Because a significant number of people cannot even bring themselves to treat family and long-time friends as a part of the human race.
Video about this here.
Years ago, sometime in the mid-1980s, there was a mini-series, North and South. It was an television program that tried to balance the record on both sides, using a fictional story of two families, and their experience. I watched it, in part, as I was also enrolled in a course on Civil War and Reconstruction, as part of my degree.
Side Note - my professor, a gentle and kindly man with an impish sense of humor, said one day about the series, "I just can't see how the South could have produced so much cotton - they couldn't spare any to cover the lady's chests." Well, there were a lot of heaving, exposed bosoms in the story.
It was kinda cheesy, but did reference the events of that time fairly well. Neither side came out as complete villains, or heroes. Just people, doing the best they could under the circumstances.

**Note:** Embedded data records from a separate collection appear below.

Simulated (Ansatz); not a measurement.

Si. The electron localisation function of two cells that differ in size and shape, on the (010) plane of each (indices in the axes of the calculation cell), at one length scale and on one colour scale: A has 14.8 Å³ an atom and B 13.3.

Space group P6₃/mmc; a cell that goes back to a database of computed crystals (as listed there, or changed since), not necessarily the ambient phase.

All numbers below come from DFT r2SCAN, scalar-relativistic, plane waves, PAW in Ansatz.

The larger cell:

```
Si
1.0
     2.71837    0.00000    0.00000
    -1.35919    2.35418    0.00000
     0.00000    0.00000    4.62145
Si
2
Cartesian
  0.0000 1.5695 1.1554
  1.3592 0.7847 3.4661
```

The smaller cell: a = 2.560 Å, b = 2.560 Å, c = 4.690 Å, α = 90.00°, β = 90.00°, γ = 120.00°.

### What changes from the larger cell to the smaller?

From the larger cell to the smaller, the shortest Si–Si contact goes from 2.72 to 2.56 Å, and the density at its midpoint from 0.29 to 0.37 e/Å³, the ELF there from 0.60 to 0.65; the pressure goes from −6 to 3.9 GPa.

What was interesting about it was the comparison between two of the main characters, one a secessionist firebrand from the South, the other (played by Kirstie Alley - very good performance, if a little over-the-top), an abolitionist who, after her husband is killed at Harper's Ferry (a Black man), descends into madness.
Well, to be fair, neither of the two fanatics were all that emotionally or mentally stable.
The fanaticism was what fascinated me - the way those two were incapable of seeing the logic or arguments of the opposing side. Most others had opinions, but, in that story, it was the extreme radicals that pushed the war to happen.
Sometimes, I see that same fanaticism at play today.